Project looks to fight Encinitas homelessness
Encinitas will attempt to find housing for much of its homeless population through a $108,000, city-funded pilot project.
When the Encinitas City Council approved the 2016-17 budget on June 22, money was designated for the Encinitas Opening Doors pilot project, proposed by the Community Resource Center and Interfaith Community Services — two northern San Diego County social service organizations.
With funding starting July 1, CRC has appointed Azucena Acosta, MSW, as its “Housing Navigator” — a full-time social worker who meets with homeless individuals on the streets, identifies their needs through a specific assessment tool and walks them through the steps to obtain housing.
Rental-assistance programs already exist, particularly for homeless veterans, but what’s lacking are trained case workers out on the streets, Interfaith Executive Director Greg Anglea told the Union- Tribune in April.
In addition to paying for the social worker, the project has set aside money for one-time payments to landlords who agree to accept new tenants that were formerly homeless. The city is putting $15,000 into that program to incentivize landlords to participate.
“The expectation and the hope is that this pilot project can be replicated (in other neighboring communities),” said Rebecca Palmer, the Community Resource Center’s director of programs.
Each year, the Regional Task Force on the Homeless conducts a one-day count of the homeless population in San Diego County. The most recent report, from January, showed Encinitas having 93 homeless people, of which just 39 were living in shelters. Six percent of the 54 unsheltered homeless were veterans.
Plans call for at least 50 of the city’s homeless people to be matched with the navigator, including all of the “homeless veterans seeking housing,” Palmer said. The second goal will be to obtain housing for at least 25 homeless people before the trial period ends, she said.
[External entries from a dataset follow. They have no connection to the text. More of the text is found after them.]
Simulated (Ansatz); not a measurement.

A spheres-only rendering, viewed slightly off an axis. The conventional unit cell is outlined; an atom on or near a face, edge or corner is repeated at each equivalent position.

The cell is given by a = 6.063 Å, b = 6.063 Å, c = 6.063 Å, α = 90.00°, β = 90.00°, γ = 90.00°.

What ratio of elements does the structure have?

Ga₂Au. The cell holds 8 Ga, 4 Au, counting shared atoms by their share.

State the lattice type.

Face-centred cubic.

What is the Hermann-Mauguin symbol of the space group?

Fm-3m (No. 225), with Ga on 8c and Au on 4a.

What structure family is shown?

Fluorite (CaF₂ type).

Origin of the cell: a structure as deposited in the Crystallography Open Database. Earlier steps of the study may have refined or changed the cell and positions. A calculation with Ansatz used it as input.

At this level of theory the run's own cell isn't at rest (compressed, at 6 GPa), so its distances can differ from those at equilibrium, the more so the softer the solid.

Opening Doors is part of a national effort known as the 25 Cities Initiative, a federal Housing and Urban Development agency program to end homelessness in 25 cities with high concentrations of homeless people, including the city of San Diego.
Encinitas Mayor Kristin Gaspar told the Union-Tribune she was glad to support the proposal and that it offers hope to what can seem like an overwhelming problem. With issues like this, people “feel defeated before we’ve even started,” she said.